Publisher: Electronic Arts
Developer: Electronic Arts
Release Date: 12/31/02
Let’s take a trip back in time to a day where a company named Vivendi decided to take on the task of recreating one of the greatest books of all time into a videogame. “The Fellowship of the Rings” was what came out of there work and troubles, and from what it seemed, all of the pressure of faithfully recreating the book into an adventure had seriously affected their development process. The Fellowship was not what you would call “quality entertainment,” in fact the game lacked anything that might even remotely resemble fun. Worry not, and do not let that bad taste left in your mouth corrupt your outlook on Two Towers because it proves itself to be as much fun as the movie was. One of the features I, personally, was waiting to see was if the game could replicate the feel of taking part in a battle against very high numbers of enemies without running into any hardware slowdown. If you, by some odd chance, missed the movie then you’re not going to be left in the dark on the storyline. This game covers The Fellowship of the Rings and The Two Towers just to make sure you’re not lost. The cinematics of the game will let you in on what you need to know, but not enough to ruin the movies completely, and if you are planning on seeing the movies I wouldn’t suggest watching the final cinema after beating the game.

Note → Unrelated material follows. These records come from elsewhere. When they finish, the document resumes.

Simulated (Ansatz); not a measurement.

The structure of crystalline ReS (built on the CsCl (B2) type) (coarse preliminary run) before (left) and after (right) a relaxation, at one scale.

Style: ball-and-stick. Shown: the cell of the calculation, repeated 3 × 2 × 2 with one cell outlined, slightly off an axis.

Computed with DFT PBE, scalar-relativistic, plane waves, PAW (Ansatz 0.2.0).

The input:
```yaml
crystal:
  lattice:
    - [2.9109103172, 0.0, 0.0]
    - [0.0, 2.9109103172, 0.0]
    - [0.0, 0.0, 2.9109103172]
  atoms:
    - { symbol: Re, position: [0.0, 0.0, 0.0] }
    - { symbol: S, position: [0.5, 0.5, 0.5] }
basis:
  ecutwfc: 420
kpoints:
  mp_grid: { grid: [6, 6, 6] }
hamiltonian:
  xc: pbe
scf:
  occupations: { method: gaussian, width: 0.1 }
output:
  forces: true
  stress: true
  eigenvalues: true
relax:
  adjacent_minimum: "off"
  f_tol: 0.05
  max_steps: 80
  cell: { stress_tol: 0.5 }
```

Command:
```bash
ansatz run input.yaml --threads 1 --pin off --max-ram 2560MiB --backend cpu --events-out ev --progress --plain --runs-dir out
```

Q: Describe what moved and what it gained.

As the game starts off you take the role of Isildur, the heir to the thrown of man, to battle the orcs and trolls that comprise the army of the evil demon Sauron at the foot of Mount Doom. Unless you took the time to read the manual before you got to this point, you might pause and look at it. You just got thrown into game play without even knowing how to play; this is becoming an unwanted trend in the gaming industry. Right away one will begin to learn how fast-paced the action is in this game, as opposed to the mindless meandering. The battles are fierce and invigorating and do not get to the point where you get bored too quickly. The controls are simple enough such that you can pick it up about two kills into the game, however since the controls are so simply mastered you will quickly engage in combat with many enemies at a single point in time. One of the main tasks that this game was given was to be able to show the scale of battle that there was in the movie and to give the illusion that you are fighting enemies on a much larger scale than you actually are. Some levels, however, are simply just diving your way into a large group of enemies and just start swinging, on the other hand of that it is very hard to finish a combo because there is nothing stopping an Urak-Hai from driving their sword into your backside while you are attempting to inflict the heavy damage. To avoid diving into a battle that can prove to be deadly you may want to consider using your characters projectile weapon to thin out the numbers before you go in to do some more damage.
In the bottom left hand corner of your screen you will see a circular dial with a tall bar sticking out of it. These are your Skill and Experience meters. Your skill meter fills at different rates depending on the level and complexity of the attacks and combos you use. As your skill meter starts to fill you will be stronger with your attacks and get higher ratings and each attack adds on to your Experience meter. When your Experience meter fills you gain a level; every other level gives you more attacks that you can buy with the points you will earn from filling your experience meter. Some of the further attacks will include: stronger projectile and charge attacks, more knockdown combos, and the troll, orc, and Sauron Banes that all provoke an instant kill. If you are not high enough level to purchase the Bane attacks then you can pull the R trigger while your enemy is on the ground to stab your sword, axe, or dual blades into the opponent to quickly end their existence. The fighting of this game is one of the best and most fun I have seen. I would compare the game play of this one to that of a 3D Final Fight with melee combat that includes more than hand-to-hand. It’s along the same lines with Final Fight when it comes to replay value because it doesn’t pose many new aspects when you beat it again and again. The only real change is your fighting style, switching from Legolas’ shooting arrows to Aragorn’s swordplay and finally down to Gimli’s mastery of the axe, and some minor changes in dialogue from character to character. It carries over in replay ability because of the simple fact that the game play alone is fun enough to do over and over again, but to be quite honest Helms Deep (the last three levels) are enough to keep me occupied until the Return of the Kings is released. The battle at Helms Deep really did well with the illusion of fighting Ten thousand Urak-Hai.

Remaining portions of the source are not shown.